Ask The Right Rent Payment Holiday Questions

  1. Ask the tenant if they have been made redundant or been furloughed. There is a difference – made redundant and they might have a small payment but no income. Furloughed, and they should be getting at least 80 percent of their salary from the government’s scheme (and the other 20 percent is meant to be topped up by their employer). Do they really need a rent payment holiday in that case?
  2. Can they supply proof of their current situation from their employer? This could be useful if you need to ask your mortgage provider for a mortgage holiday as you can explain that your tenant is having issues.
  3. Have they developed an expenses spreadsheet to show their monthly budget?
  4. Are there any loans or credit cards that payment holidays can be taken out on rather than causing issues with your rent?

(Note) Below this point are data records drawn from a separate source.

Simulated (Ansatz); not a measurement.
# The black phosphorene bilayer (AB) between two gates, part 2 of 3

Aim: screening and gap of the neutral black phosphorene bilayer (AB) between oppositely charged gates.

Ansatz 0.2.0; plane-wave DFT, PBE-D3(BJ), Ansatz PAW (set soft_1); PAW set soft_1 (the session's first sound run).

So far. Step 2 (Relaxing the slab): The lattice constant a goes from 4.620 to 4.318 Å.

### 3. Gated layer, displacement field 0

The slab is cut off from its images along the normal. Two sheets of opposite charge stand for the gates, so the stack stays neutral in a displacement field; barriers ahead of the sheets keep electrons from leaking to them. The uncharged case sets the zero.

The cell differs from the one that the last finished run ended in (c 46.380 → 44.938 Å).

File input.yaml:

  5. Do they have savings? Tenants might be unwilling to make use of savings, but they may have to – we’re all having to use money we would rather use elsewhere if the furlough issue has been handed to us.
  6. Is there anybody else residing in the home who can help? Or is there a family member who can assist in any way?
  7. Make sure they know their rent remains legally due and will be a debt if they don’t pay – ask them if they are away of this, as it might be the catalyst they need to look at their savings or ask for family’s help.
  8. How do they propose to pay back the rent payment holiday amount?
  9. Would a rent reduction be better?

Finding out as much as possible about the situation, the reason for asking for a rent payment holiday, and what the tenants hope to do in the future regarding the debt is crucial – only then can landlords make an informed decision.